Keeping up with Competition - October 2023
A monthly newsletter by Axiom5
Axiom5 marked its first anniversary on September 1, 2023. One of the things that brought us together is our shared love of learning about new businesses and how they interact with competition law and policy. Our team has been following the development of Indian competition law since its inception. We've all enjoyed sharing updates on Indian competition law with our colleagues, clients, and anyone else who's interested.
As we continue our journey, we plan to spend some time each month keeping abreast of developments in Indian competition law. The inaugural edition of our monthly newsletter, Keeping up with Competition, is packed with great content.
We hope you enjoy it!
CCI becomes fully functional
After almost a year of uncertainty, the Competition Commission of India (CCI) is finally back in full swing. The former CCI chairperson, Mr. Ashok Kumar Gupta, retired in October 2022, leaving the Commission with only two members. This made it difficult for the CCI to clear mergers and acquisitions (M&A) transactions and decide on behavioural cases.
Until Ms. Ravneet Kaur was appointed on July 3, 2023, the technically inquorate CCI had to rely on the 13th century doctrine of "necessity" to clear M&A transactions. We had suggested invoking this doctrine to address the impasse in decision-making following Mr. Gupta's retirement. Subsequently, the Delhi High Court stepped in and directed the two-member CCI to adjudicate Alliance of Digital India Foundation's complaint against the measures adopted by Google to follow an order issued by the CCI headed by Mr. Gupta.

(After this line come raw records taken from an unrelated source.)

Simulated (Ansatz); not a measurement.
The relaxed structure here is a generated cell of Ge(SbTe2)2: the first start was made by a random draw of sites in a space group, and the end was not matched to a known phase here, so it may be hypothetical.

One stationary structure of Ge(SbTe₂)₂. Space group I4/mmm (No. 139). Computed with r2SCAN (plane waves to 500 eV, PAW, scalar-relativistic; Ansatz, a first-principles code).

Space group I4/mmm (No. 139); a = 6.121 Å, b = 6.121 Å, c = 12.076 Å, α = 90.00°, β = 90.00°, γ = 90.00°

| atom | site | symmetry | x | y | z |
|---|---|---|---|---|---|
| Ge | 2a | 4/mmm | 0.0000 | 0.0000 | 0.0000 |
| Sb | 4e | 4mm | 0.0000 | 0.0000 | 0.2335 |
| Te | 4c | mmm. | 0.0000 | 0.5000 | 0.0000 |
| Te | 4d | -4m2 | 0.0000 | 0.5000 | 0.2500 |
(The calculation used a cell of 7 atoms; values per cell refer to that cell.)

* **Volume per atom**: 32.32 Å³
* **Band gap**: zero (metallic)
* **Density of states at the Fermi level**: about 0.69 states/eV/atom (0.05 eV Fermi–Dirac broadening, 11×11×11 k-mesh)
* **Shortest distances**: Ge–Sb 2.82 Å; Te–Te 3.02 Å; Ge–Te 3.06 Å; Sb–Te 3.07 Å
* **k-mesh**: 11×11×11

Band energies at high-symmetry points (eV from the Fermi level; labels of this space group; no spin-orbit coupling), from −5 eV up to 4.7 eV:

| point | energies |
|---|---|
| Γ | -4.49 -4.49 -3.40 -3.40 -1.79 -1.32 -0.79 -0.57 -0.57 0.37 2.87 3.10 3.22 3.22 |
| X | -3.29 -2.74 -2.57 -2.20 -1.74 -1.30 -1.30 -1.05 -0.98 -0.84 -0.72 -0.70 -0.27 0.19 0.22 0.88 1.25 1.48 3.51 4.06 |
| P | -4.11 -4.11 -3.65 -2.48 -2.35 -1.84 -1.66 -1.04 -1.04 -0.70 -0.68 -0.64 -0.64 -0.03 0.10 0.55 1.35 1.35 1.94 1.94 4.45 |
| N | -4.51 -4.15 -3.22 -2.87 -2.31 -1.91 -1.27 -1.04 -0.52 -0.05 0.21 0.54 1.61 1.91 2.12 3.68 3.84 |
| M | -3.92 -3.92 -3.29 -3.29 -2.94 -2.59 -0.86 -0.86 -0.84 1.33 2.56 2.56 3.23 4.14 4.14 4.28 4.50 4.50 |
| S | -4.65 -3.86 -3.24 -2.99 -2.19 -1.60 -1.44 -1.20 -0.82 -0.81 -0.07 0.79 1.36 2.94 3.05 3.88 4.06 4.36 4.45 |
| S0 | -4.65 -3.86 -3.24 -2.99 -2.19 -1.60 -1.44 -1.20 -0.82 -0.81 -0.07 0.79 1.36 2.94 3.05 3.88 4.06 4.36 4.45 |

The CCI is a quasi-judicial body that requires at least three members to adjudicate cases. Therefore, with two members retiring in quick succession - Mr. Bishnoi in August this year followed by Ms Verma in September, the CCI was for a short while left with only its new Chairperson, Ms Kaur. That changed when the government appointed 3 new members on September 19: Mr. Anil Agrawal, Mr. Deepak Anurag, and Ms. Sweta Kakkad. The reconstituted CCI now has four members, including the Chairperson.
The appointment of the CCI members seems to have been well-considered. There are several firsts:
Ms. Ravneet Kaur is the first woman to head the CCI and joins the ranks of other female heads of competition authorities, most notably Ms. Lina Khan who heads the US competition regulator, the Federal Trade Commission, and Ms. Sarah Cardell who heads the Competition and Markets Authority in the UK.
Ms. Kaur is also the second woman to serve as the head of an economic regulator, after Ms. Madhabi Puri Buch who was selected to head the Indian securities market regulator in 2022.
The revamped CCI has equal representation, with 2 female and 2 male members.
Each of the 4 members will serve their full 5 year term, and Ms. Sweta Kakkad will be eligible for re-appointment, which is something that has not happened since the Competition Act was implemented in 2009.
This is all very exciting news, and it's great to see that the CCI is finally getting some much-needed diversity.
Stakeholder consultation on draft regulations
The new CCI Chairperson has been very active since taking office. Under her leadership, the CCI has issued draft regulations on settlements and commitments, and combinations, and is inviting comments and suggestions from all stakeholders. The regulations are expected to be finalized by mid-November. You can read Axiom5's analysis of the draft settlement and commitment regulations here, and our analysis of the draft combination regulations here.
M&A approvals invoking the doctrine of necessity
Despite lacking quorum in the first half of September, the CCI under Ms. Kaur’s leadership cleared several M&A transactions.
While the government was busy picking new members, the CCI kept clearing notified transactions based on the doctrine of necessity after Mr. Bishnoi retired in August 2023. In September, the CCI approved 10 transactions, including the acquisition of Carlsberg South Asia Pte. Ltd. by Carlsberg Breweries, under the green channel mechanism. It has only published its decisions on 5 transactions. A summary of those decisions is available here. Two decisions stand out because of the remedies imposed by the CCI, and one more for levy of penalties for misuse of the green channel approval route.
CCI approves AirIndia-Vistara merger
The merger of Air India and Vistara is the latest in a series of consolidations in the Indian airline industry. The government of India spent nearly two decades trying to sell Air India, which was in financial trouble. When Tata Sons agreed to buy Air India in 2021, the CCI approved the deal without hesitation, even though Tata Sons already held a stake in Vistara, a joint venture with Singapore Airlines.
However, the CCI took a longer time to approve the merger of Air India and Vistara, and only did so after the companies agreed to certain conditions. The CCI was concerned that the merged entity would have significant market power on certain domestic and international routes, which could lead to higher prices and lower quality service.
The companies agreed to maintain minimum levels of service on certain routes for four years in order to address the CCI's concerns. The CCI then approved the merger.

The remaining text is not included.